4. How a Gardener Can Work With Our Nature: Controlling Spread

Controlling our growth is a matter of respectfully interrupting our natural reproductive cycles. It does not require fighting our nature, but rather, guiding it.

5. The Most Effective Control: Deadheading

The single most impactful action you can take is deadheading. By removing our spent flower heads before the seeds mature and disperse, you directly prevent the next generation of volunteers from appearing. Simply snip off the flower stem down to the next set of leaves. This practice not only controls our spread but also encourages us to put energy into producing more blooms rather than seeds, potentially extending our flowering period. If you wish to have a few new plants, you can allow the last flowers of the season to go to seed, providing food for birds and ensuring some natural regeneration.

6. Managing the Underground Expansion: Division

For perennial varieties that spread via rhizomes, periodic division is the key to control. Every three to four years, in either early spring or early fall, you can dig up the entire clump. Using a sharp spade or knife, you can slice through the root mass to divide it into smaller sections. This process mimics a natural disturbance and is actually beneficial to us, as it rejuvenates older, crowded centers that may have begun to die out. You can replant a division or two in the original location and share, relocate, or compost the remainder. This is an excellent way to manage our size and propagate us intentionally.

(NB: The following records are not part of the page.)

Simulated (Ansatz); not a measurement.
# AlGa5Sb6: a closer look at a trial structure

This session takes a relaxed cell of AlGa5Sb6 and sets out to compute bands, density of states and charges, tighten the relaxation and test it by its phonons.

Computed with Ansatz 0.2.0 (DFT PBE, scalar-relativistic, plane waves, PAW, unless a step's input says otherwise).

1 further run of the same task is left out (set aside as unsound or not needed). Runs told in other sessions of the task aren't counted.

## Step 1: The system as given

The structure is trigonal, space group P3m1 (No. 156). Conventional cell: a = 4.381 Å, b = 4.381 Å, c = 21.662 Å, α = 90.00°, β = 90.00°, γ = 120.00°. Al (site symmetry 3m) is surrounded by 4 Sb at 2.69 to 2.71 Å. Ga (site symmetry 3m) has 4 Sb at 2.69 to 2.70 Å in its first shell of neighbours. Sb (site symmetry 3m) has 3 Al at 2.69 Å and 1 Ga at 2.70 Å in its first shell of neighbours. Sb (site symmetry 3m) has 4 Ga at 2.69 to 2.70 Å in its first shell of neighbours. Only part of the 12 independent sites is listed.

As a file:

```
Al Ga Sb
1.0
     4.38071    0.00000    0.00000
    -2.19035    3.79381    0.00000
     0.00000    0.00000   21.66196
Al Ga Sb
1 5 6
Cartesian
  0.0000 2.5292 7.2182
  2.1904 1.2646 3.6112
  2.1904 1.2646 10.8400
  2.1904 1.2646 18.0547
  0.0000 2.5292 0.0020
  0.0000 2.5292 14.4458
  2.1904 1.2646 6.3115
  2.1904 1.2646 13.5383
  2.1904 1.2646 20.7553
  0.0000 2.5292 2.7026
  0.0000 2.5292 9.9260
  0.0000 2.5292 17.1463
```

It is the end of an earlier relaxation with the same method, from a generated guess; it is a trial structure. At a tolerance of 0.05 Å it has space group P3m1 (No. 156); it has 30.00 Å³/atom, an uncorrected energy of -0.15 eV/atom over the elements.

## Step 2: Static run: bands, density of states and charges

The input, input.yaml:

7. Strategic Planting and Edging

Another method is to work with our habits in your garden design. Planting us in areas where we have natural boundaries, such as against a path, a wall, or in a raised bed, can physically contain our rhizomatous spread. Alternatively, you can install a vertical edging barrier sunk about 6 inches into the soil around the planting area to block the advance of the underground rhizomes. This creates a defined space for us to thrive without encroaching on our neighbors.